You will not yet see anything change on the Purview UI. It is only once you create an instance of the process that they will appear amongst your other data sources.
Get entity type
Next, we must find the type of the entities we are tracking the lineage of. You will have to do this once for each different source type you have e.g. datalake file, azure sql table, azure sql view.
Locate an asset of the given entity type in Purview and find its guid:
Pass in the guid to the below function to get the Purview type:
def getEntityTypeOfGuid(guid): entity = client.get_entity(guid = guid) return entity['entities'][0]['typeName']

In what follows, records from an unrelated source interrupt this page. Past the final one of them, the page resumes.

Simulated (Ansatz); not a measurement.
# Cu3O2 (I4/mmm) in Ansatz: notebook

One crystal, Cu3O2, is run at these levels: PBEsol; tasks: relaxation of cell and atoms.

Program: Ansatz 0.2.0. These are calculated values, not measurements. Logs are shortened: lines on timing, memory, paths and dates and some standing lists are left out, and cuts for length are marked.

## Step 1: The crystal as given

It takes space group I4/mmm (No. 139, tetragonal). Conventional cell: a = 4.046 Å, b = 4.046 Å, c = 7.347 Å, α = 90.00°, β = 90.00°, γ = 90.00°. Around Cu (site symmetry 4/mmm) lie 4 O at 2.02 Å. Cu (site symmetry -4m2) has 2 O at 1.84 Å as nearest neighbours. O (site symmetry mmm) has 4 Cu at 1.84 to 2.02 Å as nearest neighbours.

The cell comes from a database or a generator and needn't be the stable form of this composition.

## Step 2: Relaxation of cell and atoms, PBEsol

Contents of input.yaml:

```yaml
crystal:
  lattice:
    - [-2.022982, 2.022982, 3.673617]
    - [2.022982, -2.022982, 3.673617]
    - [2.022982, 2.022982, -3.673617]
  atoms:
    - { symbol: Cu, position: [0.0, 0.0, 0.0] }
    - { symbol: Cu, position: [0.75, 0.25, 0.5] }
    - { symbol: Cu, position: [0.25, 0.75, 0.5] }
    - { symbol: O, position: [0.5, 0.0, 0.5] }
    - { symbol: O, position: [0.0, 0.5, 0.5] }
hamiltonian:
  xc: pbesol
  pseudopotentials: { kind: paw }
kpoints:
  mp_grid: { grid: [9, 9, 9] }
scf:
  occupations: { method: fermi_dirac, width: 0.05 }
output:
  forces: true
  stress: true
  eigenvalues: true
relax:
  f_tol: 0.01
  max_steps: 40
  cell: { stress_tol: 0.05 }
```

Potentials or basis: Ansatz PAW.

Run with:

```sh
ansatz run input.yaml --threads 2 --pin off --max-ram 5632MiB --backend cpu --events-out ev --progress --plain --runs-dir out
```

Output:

Now, you can pass in this type and the ‘qualified name’ which can be seen from the Purview UI to retrieve an entity from Purview, rather than its guid.
Example process
We will upload the ‘RAW TO BASE DATALAKE Payroll’ process as an example:
We hardcode these values for simplicity. However, when doing this for a client, I created a dictionary with entity stage as the key and added values for the associated Purview process, source, and target types. In this way, we can dynamically retrieve the items depending on the type of process.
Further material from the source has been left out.